“Assessing Group Incentives, Independent Spending, and Campaign Finance Law by Comparing the States”

CFI release:

The surge in independent spending (IEs) in state elections between 2006 and 2018 cannot adequately be explained by the Supreme Court’s decisions that seemed to liberate IEs a decade ago. Moreover, the spending by ideological and issue groups would not be reversed by such simple legal expedients as removing all contribution limits for candidates and political parties.

These were only two of the policy conclusions in an article based on data supplied by the National Institute on Money in Politics (NIMP) that was just published by the peer-reviewed Election Law Journal (ELJ).

The article, entitled “Assessing Group Incentives, Independent Spending, and Campaign Finance Law,” was co-authored by Charles R. Hunt (Boise State University), Jaclyn J. Kettler (Boise State University), Michael J. Malbin (University at Albany, SUNY and CFI/NIMP), Brendan Glavin (CFI/NIMP) and Keith E. Hamm (Rice University).

It is available on an “open access” basis directly from the Election Law Journal.

The article shows how important it is to get away from sweeping generalizations about independent spenders. The authors created a database categorizing 97% of the IEs in the states with usable data. This showed that the actions and considerations of IE groups are much more nuanced than previously assumed. Different spenders (and different types of spenders) place their priorities on different goals, some of which are better realized through IEs than contributions. The behavior of ideological and issue groups differs from that of parties and party-affiliated groups, which in turn differs from business and labor. If the recent increase in IEs is a normative problem, the solution will be more elusive than previously thought.

The following is the article’s full Abstract, as it appears in the journal:

Abstract

Independent expenditures (IEs) in elections have increased substantially at nearly all levels of government over the past decade. Judicial decisions are only a partial explanation. The growth has been uneven across jurisdictions and types of spenders. Some past research has sought to identify what has caused the differential increase.

We examine two prominent theories using original state-level data with detailed classifications of spenders, together with data from the National Institute on Money in Politics, the Campaign Finance Institute’s historical database of state campaign finance laws, and other sources. First, we examine different types of partisan electoral competition, on the theory that independent spenders are increasingly aligning with one party or the other. We find, using multi-variate analysis, that increased partisan competition (at both the candidate level and chamber level) is in most cases a significant driver of IEs.
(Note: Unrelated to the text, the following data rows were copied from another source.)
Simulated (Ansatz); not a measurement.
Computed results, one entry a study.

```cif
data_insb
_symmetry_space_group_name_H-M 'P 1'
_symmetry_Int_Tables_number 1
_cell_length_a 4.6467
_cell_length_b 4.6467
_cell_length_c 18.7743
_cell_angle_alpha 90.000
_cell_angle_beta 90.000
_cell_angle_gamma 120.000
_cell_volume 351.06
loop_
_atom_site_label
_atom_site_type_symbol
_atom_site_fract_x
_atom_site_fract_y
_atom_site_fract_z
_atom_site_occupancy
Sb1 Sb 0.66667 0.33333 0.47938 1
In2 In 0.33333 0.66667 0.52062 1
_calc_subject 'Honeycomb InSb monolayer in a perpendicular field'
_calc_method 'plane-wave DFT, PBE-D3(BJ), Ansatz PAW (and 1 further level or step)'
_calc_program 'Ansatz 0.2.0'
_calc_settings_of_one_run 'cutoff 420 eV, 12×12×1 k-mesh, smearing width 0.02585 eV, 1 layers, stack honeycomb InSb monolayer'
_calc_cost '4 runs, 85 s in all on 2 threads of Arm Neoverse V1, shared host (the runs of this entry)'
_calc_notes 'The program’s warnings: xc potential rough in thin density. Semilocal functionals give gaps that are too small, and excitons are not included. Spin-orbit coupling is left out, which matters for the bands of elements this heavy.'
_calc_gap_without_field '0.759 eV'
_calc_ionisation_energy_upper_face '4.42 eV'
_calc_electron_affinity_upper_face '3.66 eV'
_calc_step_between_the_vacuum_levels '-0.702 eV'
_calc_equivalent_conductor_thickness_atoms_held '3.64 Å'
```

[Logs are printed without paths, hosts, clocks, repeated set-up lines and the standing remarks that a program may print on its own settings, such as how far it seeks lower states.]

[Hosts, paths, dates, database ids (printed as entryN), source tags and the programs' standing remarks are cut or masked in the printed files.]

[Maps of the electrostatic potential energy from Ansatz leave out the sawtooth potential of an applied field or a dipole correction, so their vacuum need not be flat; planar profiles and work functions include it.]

Second, we assess the theory that campaign finance contribution limits incentivize independent spending, weakening the parties and candidates. We find that limits on contributions to candidates is associated with greater IEs as a whole, but this association only held for some types of spenders. Importantly, we also find that limits only on contributions to and from the parties have little relationship with IEs beyond those of the formal parties and their closest affiliates.

State-by-state ideological and issue-driven spending appears to have weak or no association with contribution limits. Therefore, if the recent increase in IEs is in fact a normative problem, the solution may be more elusive than previously thought. While campaign finance laws can be changed (with difficulty), partisan competition is even more difficult to contain.